VHDL code Process

Question: change z <= y AFTER 30 ns to z <= y after 15 ns
why after the change above ,the value of w never updates ?

• I tried to simulate it. the value of w is changing. you mean x? – nidhin Feb 11 '15 at 7:08

Besides providing a picture as a code example:

ENTITY top IS
END ENTITY;

ARCHITECTURE example of top IS
SIGNAL w, x, y,z : integer := 0; -- initialised to 0 (zero)
BEGIN
p1: PROCESS (z)
VARIABLE a, b : integer := 0; -- initialised to 0 (zero)
BEGIN
b := a - 8;
w <= a + b;
a := a + 20;
x <= a + b + w AFTER 20 ns;
END PROCESS;

p2: y <= x + w;
p3: z <= y AFTER 30 ns;

END example;


We see X does change:

(clickable)

        p3: z <= y after 15 ns;


We see x no longer shows a different value, yet the simulation continues:

(clickable)

The reason we see any continued action is because the process is sensitive to z.

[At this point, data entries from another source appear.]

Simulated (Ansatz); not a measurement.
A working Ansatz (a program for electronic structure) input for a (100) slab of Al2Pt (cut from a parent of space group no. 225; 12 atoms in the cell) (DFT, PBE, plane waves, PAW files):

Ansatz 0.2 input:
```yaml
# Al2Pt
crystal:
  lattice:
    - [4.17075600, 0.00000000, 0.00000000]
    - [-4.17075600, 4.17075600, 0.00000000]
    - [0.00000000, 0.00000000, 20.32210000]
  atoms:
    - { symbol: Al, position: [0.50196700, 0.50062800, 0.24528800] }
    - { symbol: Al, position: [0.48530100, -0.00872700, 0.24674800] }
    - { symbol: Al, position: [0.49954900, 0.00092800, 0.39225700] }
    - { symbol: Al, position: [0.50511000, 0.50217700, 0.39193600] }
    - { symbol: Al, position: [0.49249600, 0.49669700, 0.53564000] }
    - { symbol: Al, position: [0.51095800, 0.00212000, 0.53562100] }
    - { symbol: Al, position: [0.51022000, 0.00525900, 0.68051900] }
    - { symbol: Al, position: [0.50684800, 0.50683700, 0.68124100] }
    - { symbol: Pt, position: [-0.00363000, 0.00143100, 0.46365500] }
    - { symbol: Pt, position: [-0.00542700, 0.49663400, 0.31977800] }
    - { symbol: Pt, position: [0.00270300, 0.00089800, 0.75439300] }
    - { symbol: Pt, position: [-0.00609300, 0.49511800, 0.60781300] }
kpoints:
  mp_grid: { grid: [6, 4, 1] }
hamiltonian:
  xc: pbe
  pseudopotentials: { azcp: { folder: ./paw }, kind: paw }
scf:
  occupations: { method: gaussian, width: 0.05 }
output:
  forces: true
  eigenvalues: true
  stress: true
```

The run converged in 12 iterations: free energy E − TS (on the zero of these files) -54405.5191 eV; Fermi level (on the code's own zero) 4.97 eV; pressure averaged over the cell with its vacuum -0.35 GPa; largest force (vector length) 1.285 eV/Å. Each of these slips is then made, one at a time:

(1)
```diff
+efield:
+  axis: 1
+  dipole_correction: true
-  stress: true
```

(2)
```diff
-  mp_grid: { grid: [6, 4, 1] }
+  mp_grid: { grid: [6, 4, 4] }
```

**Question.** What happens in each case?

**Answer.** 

The reason we see x is 0 and never changes is because how projected waveforms are scheduled for signal events.

A new event on z comes along and causes a new assignment to x before the scheduled previously projected waveform resulting in the previously scheduled transaction being deleted from the projected output waveform.

See IEEE Std 1076-2008 10.5.2.2 Executing a simple assignment statement, paragraph 7:

The sequence of transactions is then used to update the projected output waveform representing the current and future values of the driver associated with the simple waveform assignment statement. Updating a projected output waveform consists of the deletion of zero or more previously computed transactions (called old transactions) from the projected output waveform and the addition of the new transactions, as follows:
a) All old transactions that are projected to occur at or after the time at which the earliest new transaction is projected to occur are deleted from the projected output waveform.
b) The new transactions are then appended to the projected output waveform in the order of their projected occurrence.
If the initial delay is inertial delay according to the definitions of 10.5.2.1, the projected output waveform is further modified as follows:
1) All of the new transactions are marked.
2) An old transaction is marked if the time at which it is projected to occur is less than the time at which the first new transaction is projected to occur minus the pulse rejection limit.
3) For each remaining unmarked, old transaction, the old transaction is marked if it immediately pre- cedes a marked transaction and its value component is the same as that of the marked transaction.
4) The transaction that determines the current value of the driver is marked.
5) All unmarked transactions (all of which are old transactions) are deleted from the projected output waveform.

Our first transaction on x is scheduled to occur at Time 20 ns.

An event on z causes a new x transaction to be scheduled for Time 35 ns. This does not result in the old transaction being marked and it is removed.

The why of this comes from the delay model. See 10.5.2 Simple signal assignments, 10.5.2.1 General, the difference between inertial and transport delays. An inertial delay model is the default (when the transport delay model isn't specified).

See 10.5.2.1 paragraph 6:

Every inertially delayed signal assignment has a pulse rejection limit. If the delay mechanism specifies inertial delay, and if the reserved word reject followed by a time expression is present, then the time expression specifies the pulse rejection limit. In all other cases, the pulse rejection limit is specified by the time expression associated with the first waveform element.

The previously scheduled transaction on x is within the pulse rejection limit for the new transaction on x and is dropped. This happens for every z transaction scheduled to occur within the pulse rejection limit of x.

It happens because the rejection limit is taken from the first scheduled waveform (the expression after 20 ns), which tells you the delay represents the switching time for x. You could change the delay mechanism to transport and remove the pulse rejection limit or artificially shorted in by providing an explicit reject time.

VHDL by default expects you to use switching delays and not transport delays.